PS. I got an 81 as my final mark in my Math 3020 Introduction to Abstract Algebra class, and an 88 in my Math 2155 Introduction to Mathematical Structures class. Not bad for an old guy!

Sabbatical Day 34 – Workload

Last night I was up until 4:30am finishing my homework for my class today.  It’s the second assignment and had just 5 questions.  The last question really kicked my butt for a while; it took me 8 hours on its own.  The question was:

Prove that a finite ring R cannot have characteristic zero. (Hint: Begin by showing that for each element x ϵR, there must exist some positive integer kxsuch that kxx = 0R.)

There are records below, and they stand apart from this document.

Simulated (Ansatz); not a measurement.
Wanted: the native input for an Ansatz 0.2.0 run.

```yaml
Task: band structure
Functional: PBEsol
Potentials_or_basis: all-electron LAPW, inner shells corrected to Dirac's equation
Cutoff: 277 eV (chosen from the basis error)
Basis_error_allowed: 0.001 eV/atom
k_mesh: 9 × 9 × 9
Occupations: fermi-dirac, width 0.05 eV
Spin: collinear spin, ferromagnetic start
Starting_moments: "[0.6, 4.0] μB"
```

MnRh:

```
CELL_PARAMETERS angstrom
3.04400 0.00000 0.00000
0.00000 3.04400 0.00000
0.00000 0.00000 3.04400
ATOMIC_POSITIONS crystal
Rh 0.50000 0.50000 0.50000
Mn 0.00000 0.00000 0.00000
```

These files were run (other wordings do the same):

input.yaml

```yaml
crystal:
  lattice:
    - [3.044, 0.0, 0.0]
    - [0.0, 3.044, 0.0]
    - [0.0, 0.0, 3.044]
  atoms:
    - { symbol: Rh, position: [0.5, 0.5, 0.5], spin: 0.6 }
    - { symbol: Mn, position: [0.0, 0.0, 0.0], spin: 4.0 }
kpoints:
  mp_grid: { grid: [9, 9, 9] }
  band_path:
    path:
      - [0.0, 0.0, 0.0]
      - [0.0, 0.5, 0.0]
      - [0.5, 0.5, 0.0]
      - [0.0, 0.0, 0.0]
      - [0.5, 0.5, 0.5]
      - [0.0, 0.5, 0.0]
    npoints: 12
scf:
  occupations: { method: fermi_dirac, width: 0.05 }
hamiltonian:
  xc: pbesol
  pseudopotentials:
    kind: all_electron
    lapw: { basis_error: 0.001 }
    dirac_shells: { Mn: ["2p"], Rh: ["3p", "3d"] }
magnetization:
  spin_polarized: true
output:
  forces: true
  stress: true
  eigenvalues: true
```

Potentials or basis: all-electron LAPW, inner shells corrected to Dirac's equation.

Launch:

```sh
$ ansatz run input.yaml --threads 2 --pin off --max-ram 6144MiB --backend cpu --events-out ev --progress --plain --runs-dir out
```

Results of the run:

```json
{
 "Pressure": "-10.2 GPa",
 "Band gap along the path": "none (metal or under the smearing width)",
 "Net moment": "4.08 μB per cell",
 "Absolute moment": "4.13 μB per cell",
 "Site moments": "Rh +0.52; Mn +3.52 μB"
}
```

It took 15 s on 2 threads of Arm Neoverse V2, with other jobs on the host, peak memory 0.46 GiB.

I did manage to solve it, but it took a lot of tries.  Basically, I ended up using a kind of proof by nested contradiction.  I won’t share the details here, but after class this morning, I went to see the prof and asked him about my work (after handing it in).  My logic was sound, but there was a simpler proof available which he explained.  It’s actually kinda cool.  The class, Math 3020 Introduction to Abstract Algebra, is all that I hoped it would be: challenging, interesting, and totally devoid of practical application!  Also, I don’t have to do any computing… just reasoning and creativity.  I don’t have to deal with numbers (much) – it’s much more like programming than bookkeeping.  I’ve also learned to use LibreOffice Formula Editor (Math) and I love it!  Yesterday I learned how to add my own custom symbols (I added a star and a not-congruent symbol).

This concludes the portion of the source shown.